Butler’s Laura Documentary Progressing

November 17, 2009

As those of you who have been following Dean Butler’s blog know that he has been working on his new documentary about Laura. He’s spent time in De Smet, South Dakota and at the Hoover library in West Branch, Iowa. An article in the De Smet News reports that they were filming from Thursday to Monday last week at the Memorial Society and at the Ingalls Homestead from Saturday and Sunday. Many cast members from the Wilder pageant this last year were called upon to act out scenes for the documentary. According to the news, the documentary will start with Laura’s marriage and cover how she became a writer. John Miller is supposed to be interviewed about the process of collaboration between Laura and Rose and several people are being interviewed about Native Americans and their portrayal in the books. Butler expects to shoot some 40 to 50 hours of film that will be edited down to about an hour long DVD. He expects to have it ready for sale by April 2010. A previous potential release date for the Almanzo video was eventually pushed back almost 6 months. No telling if a similar delay is to be expected with this publication.

Potato Cakes

November 13, 2009

One of my special areas of interest is historic foodways and I have learned to cook and make many things from the Laura books. One of the foods Laura talks about that was already a tradition in my family, and one of my personal specialties, is potato cakes. It used to be that there were

Potato Cakes

Potato Cakes

many recipes that were deliberately designed to give food a second life as something else. It helped avoid waste. Potato Cakes is one of these recipes.

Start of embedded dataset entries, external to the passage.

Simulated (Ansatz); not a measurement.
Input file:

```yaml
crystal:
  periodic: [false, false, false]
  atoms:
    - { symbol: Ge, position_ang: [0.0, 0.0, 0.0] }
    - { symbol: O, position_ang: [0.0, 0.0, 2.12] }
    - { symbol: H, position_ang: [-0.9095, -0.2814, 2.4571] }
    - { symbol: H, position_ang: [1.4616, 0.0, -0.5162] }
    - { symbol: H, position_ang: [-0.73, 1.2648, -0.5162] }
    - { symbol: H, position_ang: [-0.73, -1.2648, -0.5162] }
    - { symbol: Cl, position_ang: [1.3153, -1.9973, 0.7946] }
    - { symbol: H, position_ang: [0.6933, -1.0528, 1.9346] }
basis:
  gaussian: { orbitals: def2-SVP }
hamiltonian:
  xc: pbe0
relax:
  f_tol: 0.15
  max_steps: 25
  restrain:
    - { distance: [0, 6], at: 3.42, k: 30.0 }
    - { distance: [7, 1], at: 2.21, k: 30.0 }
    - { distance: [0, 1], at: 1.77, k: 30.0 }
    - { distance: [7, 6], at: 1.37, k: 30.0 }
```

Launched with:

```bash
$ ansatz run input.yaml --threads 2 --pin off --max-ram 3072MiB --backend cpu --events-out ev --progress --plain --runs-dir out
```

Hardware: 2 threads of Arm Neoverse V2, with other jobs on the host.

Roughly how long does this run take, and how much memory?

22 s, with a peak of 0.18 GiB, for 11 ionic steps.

Ingredients for Potato Cakes

Ingredients for Potato Cakes

You start with yesterday’s left over mashed potatoes, the smoother the better. Then depending on how many potatoes you have, you beat up an egg and stir it in. I usually add a little freshly ground pepper at this point, but that is optional. Stir until it’s all one consistently . You want it to flow, but not be too liquidy. Then in modern kitchens either use an electric skillet on a frying pan on the stove, put in about 1/4 inch of oil in the bottom of the pan. Drop the potato mixture in with a spoon and push it flat with a spatula. Fry until it develops a crust on the bottom, then flip and repeat. Drain on a paper towel and salt to taste. They are best when served hot.

Get Out and Walk

November 9, 2009

Lots of people making a Laura trip for the first time, especially those who haven’t put in a lot of effort to research what’s there, don’t know what to expect at a Laura homesite town. The more you put into prepping a trip and asking questions ahead of time the more you get out of it. Most of these towns don’t tell you everything in an one stop shopping type format and all of them house extra little jewels if you’re willing to dig.

However, no matter which Laura town you visit the best piece of advice I can give you is to park your car, get out and walk. Laura didn’t experience these towns zooming by a car window and to get the best experience neither should you. This was borne into me again in my last trip to De Smet.

My favorite Laura experience happened in De Smet during a Laura conference. I was wearing a long dress and walked up the road from the schoolhouse back up to the front gate. It was really a magical experience.  The sun beat down, the wind tossed the prairie grasses, kids were singing, insects were buzzing and little clouds of dust swirled up with each step. This was the very road that Laura and her whole family must have walked a 1000 times, I felt like Laura was just over the hill at any minute.

A more practical experience getting a feel for the town can be had in any town. Although I’ve walked all over De Smet (there is even an official walking tour now) and I even met a family once who had taken an airport shuttle to town (from the “big city”) and more walking literally everywhere for the week. I think Pepin offers a great example of getting a feel for the town by walking. When I am town for Laura Days I tend to park my car either by the library or the Pepin Motel if I’m staying there, and leave it there until I head over to the Wayside (the replica cabin site) and the Little House Store in Lund. Walking gives you a feel for the town, how close things are. In the right part of town you’ll see all kinds of unique shops that you can see. It gives you a feel for the spaces involved. Some day, like Pa, I’m going to walk out to the Wayside, as soon as I can talk somebody into doing it with me.

You don’t have to walk as far as that, but I want to encourage everyone on your next Laura trip. Get out and walk!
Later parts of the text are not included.